May 16, 2016
Why does it matter to me so much that I feel balance and ease and beauty on the trail? I’m reading the blog of a woman hiking the Pacific Crest Trail. Her feet hurt. It’s hot. She thinks she has to walk further every day. She lost her first toenail and believes that just goes with the territory. Snakes. Poison oak. Poodle Dog Bush.
Her writing is alluring because I keep wondering how much worse it can get. Cold. Dirt. Fog. And all of it is baneful, and somehow necessary for pushing through.
Where is the beauty? Why not learn to breathe and meet the mountains? Walk a distance that feels good? Must it be a battle, an ordeal, a lonely, hellish march?
That’s not what I want my long walks to be, and yes, I have had tired feet and focused on making miles. I don’t see much point in walking 12 hours a day except to revel in Nature, however. For me, the athletic part is purely in service of drinking in one more view, another forest, another mountain.

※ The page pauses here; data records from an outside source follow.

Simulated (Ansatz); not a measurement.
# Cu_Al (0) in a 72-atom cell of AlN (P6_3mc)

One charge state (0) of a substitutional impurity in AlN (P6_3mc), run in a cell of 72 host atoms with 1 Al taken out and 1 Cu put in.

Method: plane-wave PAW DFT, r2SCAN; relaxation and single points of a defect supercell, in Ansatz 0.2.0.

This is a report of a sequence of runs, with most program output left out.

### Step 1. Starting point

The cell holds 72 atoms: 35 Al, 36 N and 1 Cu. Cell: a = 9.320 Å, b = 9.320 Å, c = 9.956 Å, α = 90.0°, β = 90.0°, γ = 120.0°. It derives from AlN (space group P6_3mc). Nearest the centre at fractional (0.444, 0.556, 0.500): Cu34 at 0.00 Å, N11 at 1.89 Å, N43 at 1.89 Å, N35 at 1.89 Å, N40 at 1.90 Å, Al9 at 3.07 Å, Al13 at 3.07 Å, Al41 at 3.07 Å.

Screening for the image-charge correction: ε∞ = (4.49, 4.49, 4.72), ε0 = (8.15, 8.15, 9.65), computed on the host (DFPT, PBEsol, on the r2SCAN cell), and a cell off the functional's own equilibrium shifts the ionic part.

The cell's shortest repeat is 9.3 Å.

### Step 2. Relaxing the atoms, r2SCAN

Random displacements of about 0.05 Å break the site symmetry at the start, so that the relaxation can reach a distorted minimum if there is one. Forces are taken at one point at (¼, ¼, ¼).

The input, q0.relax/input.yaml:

Maybe this is all easy to say while sitting at home, and yet I’ve been where she’s suffering. I walked her hot stretch in the cool of the night marveling at yellow flowers lit by a brilliant full moon. I paced my steps and breathed to let the long climbs unfold like meditations, singing or reciting poetry. I want walking to be a fulfilling, enlivening way to move between heaven and earth, blending myself with the Oneness of everything.
That’s HeartSinging Walk. I believe it and strive for it.